Under Rule 97 of the High Court Rules, the Commission could seek leave to join a private action. In considering whether to grant leave, the court would consider whether the presence of the Commission "may be necessary to enable the Court effectually and completely to adjudicate upon and settle all questions involved in the proceeding."235 It seems unlikely, however, that the Commission would seek to be joined in a private action in this way. Because of its limited budget, the Commission generally declines to take action where third party action is likely or has already been taken.236Moreover, in the statutory review the Cabinet Economic Committee declined to recommend an option allowing the Commission to act as amicus curiae to represent the consumer interest.237
It follows from the above that the Commission would not be inclined to intervene in and, ultimately, take over a private action. It seems that at most, the Commission might be inclined to institute a follow-on action for pecuniary penalties and injunction to take up where a private action left off.
The Commission appears to have done so in at least one case, Commerce Commission v. Port Nelson Ltd.,238 which followed on from a private action, Stevedoring Services v. Port Nelson,239 in which the plaintiffs ran out of funds after being denied an interim injunction. In the follow-on action, Port Nelson Ltd. was required to pay a $300,000 pecuniary penalty for exclusionary conduct contravening the prohibition of abuse of dominance and two $100,000 penalties for contravening the prohibition of agreements substantially lessening competition. The court also granted injunctions restraining Port Nelson from (1) offering discounts that effectively tied pilotage or towing services to other services; and, (2) refusing to hire its tugs to ships using non-Port Nelson pilots.
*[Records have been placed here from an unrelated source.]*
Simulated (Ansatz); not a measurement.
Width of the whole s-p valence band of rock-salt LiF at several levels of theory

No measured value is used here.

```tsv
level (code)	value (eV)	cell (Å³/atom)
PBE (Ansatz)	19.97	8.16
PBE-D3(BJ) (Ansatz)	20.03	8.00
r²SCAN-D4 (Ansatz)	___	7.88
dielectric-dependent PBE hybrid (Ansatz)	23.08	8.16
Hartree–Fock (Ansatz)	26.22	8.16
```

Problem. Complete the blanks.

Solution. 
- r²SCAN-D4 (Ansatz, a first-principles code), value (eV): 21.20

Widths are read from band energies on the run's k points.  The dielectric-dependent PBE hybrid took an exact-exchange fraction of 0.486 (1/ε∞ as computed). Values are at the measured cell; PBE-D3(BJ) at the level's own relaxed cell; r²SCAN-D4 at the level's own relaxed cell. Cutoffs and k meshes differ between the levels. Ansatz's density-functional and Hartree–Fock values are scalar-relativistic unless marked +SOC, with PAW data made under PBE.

Like Australia, New Zealand permits certain restrictive business practices and proposed mergers to be immunized from legal proceedings via authorizations or clearances. Part V of the Act vests the Commerce Commission with the power to grant authorizations for agreements substantially lessening competition (§§ 27, 28), agreements with exclusionary provisions (§29), and acts of resale price maintenance (§§ 37, 38).240 Before issuing an authorization, however, the Commission must be satisfied that the benefit to the public outweighs the lessening of competition that would, or would likely, result.241 The Act does not grant any express power to issue authorizations immunizing price fixing agreements (§ 30)242 or abuse of dominant position (§ 36).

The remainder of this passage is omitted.